Making Payments to a Foreign Person
Every United States person that makes payments of fixed, determinable, annual, or periodical (“FDAP”) income (such as dividends, interest, royalties, and certain payments for personal services) to a foreign payee (including non-resident aliens, foreign partnerships, foreign corporations, and non-resident aliens or foreign fiduciaries of estates or trusts) is required to withhold US income taxes. The US payor (withholding agent) is responsible to withhold tax at the time the payment is made, deposit tax, and file timely reports. This article addresses the documents required from the foreign payee, the timing of withholding tax remittance to the IRS, and the reporting of the 1042 series after year-end.
Withholding on FDAP income is generally a statutory rate of 30%; however, if the payee is a resident of a country that has a tax treaty with the United States, the rate may be reduced. Payors should procure a form W-8BEN (individuals) or W-BEN-E (entities) from the payee to certify the payee is a resident of a country and is claiming a reduced treaty rate. The forms are also used to certify the payee’s status of Foreign Account Tax Compliance Act (“FATCA”). Without proper documentation from the payee, the US payor must withhold tax at 30%. The US payor is responsible for submitting the correct amount of tax to the IRS.
In general, Form W-8BEN-E will remain valid until the last day of the third calendar year following the year in which the form is signed. For example, Form W-8BEN-E signed on June 30, 2015, remains valid through December 31, 2018. It’s important for a withholding agent develop a process to track the expiration date and make sure a new form is obtained within 30 days after the old one expires.
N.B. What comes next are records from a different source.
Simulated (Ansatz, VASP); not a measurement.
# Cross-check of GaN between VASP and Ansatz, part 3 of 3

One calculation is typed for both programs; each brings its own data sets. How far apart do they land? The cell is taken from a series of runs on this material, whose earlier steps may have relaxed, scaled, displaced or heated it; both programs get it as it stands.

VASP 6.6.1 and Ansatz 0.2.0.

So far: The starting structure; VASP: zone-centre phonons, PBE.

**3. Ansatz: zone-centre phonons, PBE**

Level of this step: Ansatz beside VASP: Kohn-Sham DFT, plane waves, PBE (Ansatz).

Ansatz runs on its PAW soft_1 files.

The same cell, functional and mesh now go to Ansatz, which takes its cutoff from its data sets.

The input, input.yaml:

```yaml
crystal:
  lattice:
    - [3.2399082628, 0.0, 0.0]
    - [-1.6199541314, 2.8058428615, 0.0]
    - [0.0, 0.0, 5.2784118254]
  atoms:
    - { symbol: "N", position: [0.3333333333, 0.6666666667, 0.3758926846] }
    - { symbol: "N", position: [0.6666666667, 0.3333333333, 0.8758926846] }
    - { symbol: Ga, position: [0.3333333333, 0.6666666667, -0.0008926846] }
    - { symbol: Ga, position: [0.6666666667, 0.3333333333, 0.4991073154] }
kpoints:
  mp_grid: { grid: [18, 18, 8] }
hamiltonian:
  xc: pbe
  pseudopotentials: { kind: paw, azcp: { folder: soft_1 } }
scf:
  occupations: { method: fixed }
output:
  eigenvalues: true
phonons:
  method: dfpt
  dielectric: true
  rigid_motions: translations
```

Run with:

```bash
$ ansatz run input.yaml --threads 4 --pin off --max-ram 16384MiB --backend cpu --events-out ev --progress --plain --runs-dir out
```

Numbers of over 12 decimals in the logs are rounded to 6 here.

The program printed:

If US persons remit payments to a foreign person for services performed outside the US, it is recommended they indicate the services are performed outside the US in the contract; otherwise the services would be presumed to be performed in the US, and might be subject to withholding tax.
Withholding Tax Remittance
Taxes withheld must be remitted to the IRS via
electronic funds transfer (“EFTPS”) on a timely basis. The frequency of tax remittance depends upon the amount of withholding tax. Specific guidelines are provided below:
- Annual deposits (due on March 15 of the following calendar year) – when the aggregate amount of withholding tax is less than $200.
- Monthly deposits (due within 15 days after the close of such month) – when the withholding tax is greater than $200 but less than $2000.
- Quarter-monthly deposits (due within 3 banking days after the close of such quarter-monthly period, i.e., 7th, 15th, 22nd and last day of the month) – when the withholding tax is greater than $2000.
Payors of FDAP payments to foreign payees are required to prepare Form 1042-S and Form 1042-T, and provide the information to each payee and the Internal Revenue Service no later than March 15 of the year following the payment. In addition, the payor must complete Form 1042, which is a reconciliation of the withholding taxes due and paid for the year. Form 1042 is also due no later than March 15. These forms are required even if no tax is required to be withheld under a treaty.
It is important to note that a traditional income tax extension does not extend the time to file the Forms 1042-S and 1042-T. A 30-day extension for the filing of these forms will be automatically granted if Form 8809 is filed. A separate 30-day extension request letter for recipient copy of the Form 1042-S must be sent to the IRS center. An automatic six-month extension for filing the Form 1042 can be requested by filing Form 7004.